Ofcom’s fraud keywords recommendation cross-refers to its
Recommendation 4B for large or multi-risk services: that the provider
should set and record (but need not necessarily publish) internal content
policies setting out rules, standards and guidelines around what content is
allowed and what is not, and how policies should be operationalised and
enforced. The policies should be drafted such that illegal content (where
identifiable as such) is not permitted.
Recommendation 4A (which is stated not to apply to CSAM
perceptual hash and URL matching, but does not exclude fraud keyword
detection) also appears potentially relevant to the fraud keyword matching
recommendation: the service provider should have systems or processes designed
to swiftly take down illegal content of which it is aware (mirroring the
statutory obligation in S.10(3)).
Recommendation 4A goes on that for that purpose when the
provider has reason to suspect that content may be illegal content, the
provider should either make an illegal content judgement in relation to the
content and, if it determines that the content is illegal, swiftly take it
down; or do the same where its terms of service prohibit the type of illegal
content in question and the content is in breach.
Ofcom comments in relation to Recommendation 4A that:
"The design of this option
is not prescriptive as to whether services use wholly or mainly human or
automated content moderation processes." [Volume 12, para 12.50]

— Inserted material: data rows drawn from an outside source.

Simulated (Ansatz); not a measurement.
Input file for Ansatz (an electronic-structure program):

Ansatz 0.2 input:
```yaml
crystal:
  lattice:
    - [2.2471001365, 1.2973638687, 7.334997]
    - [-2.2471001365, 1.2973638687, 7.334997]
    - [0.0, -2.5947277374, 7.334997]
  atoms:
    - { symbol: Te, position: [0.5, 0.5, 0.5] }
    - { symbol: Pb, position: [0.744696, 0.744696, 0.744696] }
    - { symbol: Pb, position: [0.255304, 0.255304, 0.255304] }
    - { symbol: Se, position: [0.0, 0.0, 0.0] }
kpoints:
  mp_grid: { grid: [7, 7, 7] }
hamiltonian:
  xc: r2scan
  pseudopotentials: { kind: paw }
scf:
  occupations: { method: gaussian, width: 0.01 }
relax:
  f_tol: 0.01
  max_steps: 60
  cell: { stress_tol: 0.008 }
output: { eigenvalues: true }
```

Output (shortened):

Thus there appears to be the potential four-way interaction
between internal content moderation policies, the statutory takedown
obligation, the Recommendation 4A takedown recommendation, and the provider's
public terms of service.
How these might mesh with each other is not immediately clear to this reader. In part this could depend on questions of
interpretation of the Act, such as whether awareness for purposes of the
statutory takedown obligation requires human awareness or can be satisfied by
an automated system, and if so whether awareness equates to reasonable grounds
to infer under S.192.
Overall, the scope for arbitrary interference on user rights
of freedom of expression appears to be greater for fraud keyword detection than
with CSAM hash and URL matching.
The question of safeguards for proactive, automated
detection systems is due to raise its head again. Ofcom has said that it is
planning an additional consultation later this year on how automated tools,
including AI, can be used to proactively detect illegal content and content
most harmful to children – including previously undetected child sexual abuse
material.
30 July 2024. Correction to description of 'high hurdle'.